The Uppity Nigger. That would be Kanye West, rap artist, having the barefaced effrontery to mouth off on a telethon thus: "Bush doesn't care about Black people." He said that Blacks are described in the media as "looting" food while whites "find" it. He had a few other things to say as well, until NBC cut away and eventually censored the clip.The network fell all over itself apologizing: West's "opinions in no way represent the views of the networks." The Red Cross weighed in as well: "During the telecast, a controversial comment was made by one of the celebrities. We would like the American public to know that our support is unwavering, regardless of political circumstances."

"Kanye West Ruins Relief Show," shrieks one headline, the story continuing, "In a disgusting display, West strayed from his prepared script to offer an overflow of hatred from his mouth, taking the spotlight off of the matter at hand, turning the relief program into his own personal soapbox." Always ready to help out, Michelle Malkin is "tracking" the story of this "fiasco," of West's "meltdown." And West's swift-boating has just begun: he's apparently a "tin-foil hat conspiracist," and he was a "petulant sore loser" at the American Music Awards last year. Does he beat his dog? Did he steal chewing gum in seventh grade? Malkin and her buddies will get to the bottom of it, never fear.

But what did West actually say? Only what scores of others have already said, after all, and with some reason. Yet the emphasis has all been on West rather than his words.

Speaking truth to power? Haill, no. He "departed from the scripted comments that were prepared for him." Didn't this nigra know his place?

Anarchy. Confused mental images of New Orleans in crisis have been conjured up: a howling mob, criminals, the breakdown of law and order. "Nasty, brutish – society's net snaps," shrilled one headline, right by a picture in the print edition of frantic Black people trying to get at some scarce supplies.

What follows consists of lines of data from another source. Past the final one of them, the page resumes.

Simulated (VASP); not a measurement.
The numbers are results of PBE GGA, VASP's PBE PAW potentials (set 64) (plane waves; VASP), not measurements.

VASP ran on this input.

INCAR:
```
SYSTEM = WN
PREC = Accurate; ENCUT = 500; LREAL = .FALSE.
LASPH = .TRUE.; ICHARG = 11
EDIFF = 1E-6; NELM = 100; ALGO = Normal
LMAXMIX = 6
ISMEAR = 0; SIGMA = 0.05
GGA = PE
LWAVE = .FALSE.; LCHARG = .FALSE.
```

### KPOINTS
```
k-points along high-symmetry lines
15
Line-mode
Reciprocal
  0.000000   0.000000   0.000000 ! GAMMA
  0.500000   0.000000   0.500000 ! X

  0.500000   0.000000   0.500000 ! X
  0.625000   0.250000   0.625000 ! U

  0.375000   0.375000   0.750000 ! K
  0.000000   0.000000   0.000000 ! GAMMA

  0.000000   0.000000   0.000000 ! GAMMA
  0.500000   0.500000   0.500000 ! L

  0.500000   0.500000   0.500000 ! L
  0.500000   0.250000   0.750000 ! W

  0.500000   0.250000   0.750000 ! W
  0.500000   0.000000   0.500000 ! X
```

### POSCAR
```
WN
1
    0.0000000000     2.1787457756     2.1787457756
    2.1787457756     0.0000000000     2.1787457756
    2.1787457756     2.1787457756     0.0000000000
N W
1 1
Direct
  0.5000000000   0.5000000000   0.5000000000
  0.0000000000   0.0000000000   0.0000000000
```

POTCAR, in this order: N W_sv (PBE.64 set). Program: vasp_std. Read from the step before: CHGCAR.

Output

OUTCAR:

But it wasn't entirely that way. Conditions in the New Orleans Convention Center were grim and getting grimmer, with false promises of evacuation: every time one of those promises came, the people inside lined up, put babies and old people at the head of the lines, and waited. And waited. That sounds, at least to me, that social cohesion and humane values remained in place throughout it all. Most of the people in the Superdome behaved with tragic dignity. "[A]uthorities were heaping praise on the very people they had come to rescue. Long before the soldiers restored order and the buses arrived for evacuation, hundreds of ordinary New Orleanians banded together to prevent sheer anarchy from breaking out." But most of the media preferred to track the criminals and crackheads, giving the impression that they and their behaviour were typical. Or, should I say, stereotypical.

Looting. It's by now well-known in the blogosphere (and obviously to Kanye West) that two photographs of food-bearing individuals were captioned differently: the Black man was "looting," the whites were "finding" their food. The Right has been doing back-flips trying to explain this all away. The pictures came from two different agencies who provided their own captions. Maybe different journalistic standards were applied. Maybe the Black really did loot his food, and the whites really did find theirs. But comments like this one from photographer Chris Graythen, who provided the "finding" caption, don't inspire confidence: "These people were not ducking into a store and busting down windows to get electronics. They picked up bread and cokes that were floating in the water. They would have floated away anyhow."

Hmm…floating cokes, eh? Must be the new light version.

But in any case, food-scrounging is certainly not in the same category as running off with a plasma TV. The people in the shelters were virtual prisoners, not permitted to leave. (A Canadian reporter, Alan Freeman, found this out the hard way: having completed his interviews inside the Superdome, National Guardsmen would not allow him to depart--finally, after pleading with them, they did let him out: through an exit where water was at chest-level.) Groups of young Black men, whom the media called "looters," slipped out to scavenge for food. "They're Robin Hoods, those boys," one inmate commented--I would say accurately.